I believe edtech founders should be setting aside a few hours per week to learn new stuff that's totally unrelated to their startup.

Think of this as an R&D investment – exposing yourself to new learning experiments is what will get you the inspiration to build better ones 👇
I went through this change myself this year.

At the end of 2020, I realized I was constantly learning new stuff, but it was all related to @transcendnet and focused on "doing" rather than on the learning itself.

It felt like "survival learning".
I set a learning goal for myself in 2021: I was going to be intentional about learning new stuff outside of work every week.

Here's some stuff I'm learning and how I'm applying it to my work.
🇫🇷 French lessons (online 1:1 tutor)

I block 1h every week to learn French with a tutor on @verbling. This has been so much more effective than past classes I've taken and super personalized.

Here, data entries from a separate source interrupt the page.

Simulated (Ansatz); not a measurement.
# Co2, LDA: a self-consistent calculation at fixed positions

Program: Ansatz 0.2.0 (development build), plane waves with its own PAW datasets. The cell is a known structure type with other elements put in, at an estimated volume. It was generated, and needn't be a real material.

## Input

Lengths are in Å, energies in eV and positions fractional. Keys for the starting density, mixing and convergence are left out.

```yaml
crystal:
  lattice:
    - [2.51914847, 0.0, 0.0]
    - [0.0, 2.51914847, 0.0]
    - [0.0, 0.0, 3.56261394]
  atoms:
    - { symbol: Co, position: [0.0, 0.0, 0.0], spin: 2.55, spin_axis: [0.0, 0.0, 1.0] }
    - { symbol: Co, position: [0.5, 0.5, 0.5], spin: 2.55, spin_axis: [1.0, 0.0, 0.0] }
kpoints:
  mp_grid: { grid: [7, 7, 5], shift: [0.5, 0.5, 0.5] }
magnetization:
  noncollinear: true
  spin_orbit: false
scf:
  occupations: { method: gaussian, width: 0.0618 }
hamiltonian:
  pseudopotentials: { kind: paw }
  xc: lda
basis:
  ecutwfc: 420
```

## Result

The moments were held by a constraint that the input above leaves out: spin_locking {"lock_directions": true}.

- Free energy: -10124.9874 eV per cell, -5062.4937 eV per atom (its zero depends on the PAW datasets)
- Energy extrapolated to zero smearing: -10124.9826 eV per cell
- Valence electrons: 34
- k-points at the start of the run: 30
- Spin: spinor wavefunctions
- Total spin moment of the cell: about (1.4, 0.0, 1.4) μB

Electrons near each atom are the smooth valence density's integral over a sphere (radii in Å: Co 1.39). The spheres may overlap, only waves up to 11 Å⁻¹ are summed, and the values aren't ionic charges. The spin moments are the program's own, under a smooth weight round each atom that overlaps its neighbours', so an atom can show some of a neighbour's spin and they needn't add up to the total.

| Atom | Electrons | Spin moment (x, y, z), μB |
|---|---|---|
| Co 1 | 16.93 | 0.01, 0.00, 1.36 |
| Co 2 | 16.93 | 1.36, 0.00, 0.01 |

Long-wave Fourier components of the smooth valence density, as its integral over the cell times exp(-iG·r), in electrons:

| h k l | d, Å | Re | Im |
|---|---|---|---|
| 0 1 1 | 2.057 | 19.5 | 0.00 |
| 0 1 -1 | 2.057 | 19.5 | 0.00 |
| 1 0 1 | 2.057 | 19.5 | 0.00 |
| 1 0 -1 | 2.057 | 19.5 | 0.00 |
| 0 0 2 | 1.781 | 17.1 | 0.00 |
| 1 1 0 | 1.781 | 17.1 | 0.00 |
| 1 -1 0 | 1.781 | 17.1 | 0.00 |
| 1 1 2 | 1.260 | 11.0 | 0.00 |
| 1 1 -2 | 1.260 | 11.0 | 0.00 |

I actually like how Verbling enables the instructor to teach better!
💃 Flamenco guitar (1:1)

Recently started lessons with a Madrid musician (socially distant classes are interesting lol).

I already play guitar and basic flamenco, but we are going back to the basics of strumming in flamenco and naming things I've done for years w/o knowing.
📚 Bookclub (self-paced + online calls)

Joined one recently with Transcend Fellows and was in one last year with some wonderful humans.

The group makes the experience, and a great excuse to dissect arguments and their applications to your work.
🏃 Running a half-marathon (self-paced week runs + weekly group runs)

This is the most unstructured learning experience of all: using some guidance from @marini's Garmin profile, listening to your body watching others run, and using the group for accountability.
Some general lessons from this:

1️⃣ Time

Yes, it's hard to find the time to do this initially. I didn't think I had the hours.

Enter the behavioral magic of blocking time on your calendar: once it's in it, you are way less likely to cancel. You find a way to work around it.
2️⃣ Curricula are always different

I'm building a new "personal curriculum" for each new thing I'm learning. All based in Notion!

I'm slowly getting better at analyzing how my "personal curriculum" should differ based on the topic. The main insight here is these almost differ.
For example, my French curriculum Notion pages uses linked databases all the time, because I want to create a repository of all words I'm learning but also connect them to each lesson so I have context.

Verbling also echoes this in the platform.
This is less important in my guitar lessons, where photos and videos are a lot more important.

It's also a lot more "scaffolded" you rarely advance until you've gotten the previous concept, so you want to make sure you can check concepts off as you learn.
3️⃣ Having instructors is all about context + motivation

My flamenco instructor has a bunch of his materials available online. But I get very little value from doing those sheets on my own.

What I get is the wider context to the lessons (random rants, sharing other guitarists).
Having clear goals for every week is super motivating.

The last thing I want is to show up unprepared for the next session, and I'm much more likely to put in the time to train than if I were by myself.
4️⃣ Learning styles

There's actually not a ton of research proving "learning styles" are a thing. https://en.wikipedia.org/wiki/Learning_styles

Having diverse learning experiences pushes you to forget your self-imposed preferences and be more open-minded about what + how you can learn!
Personal example:

My French tutor always pushes me to get the pronunciation right.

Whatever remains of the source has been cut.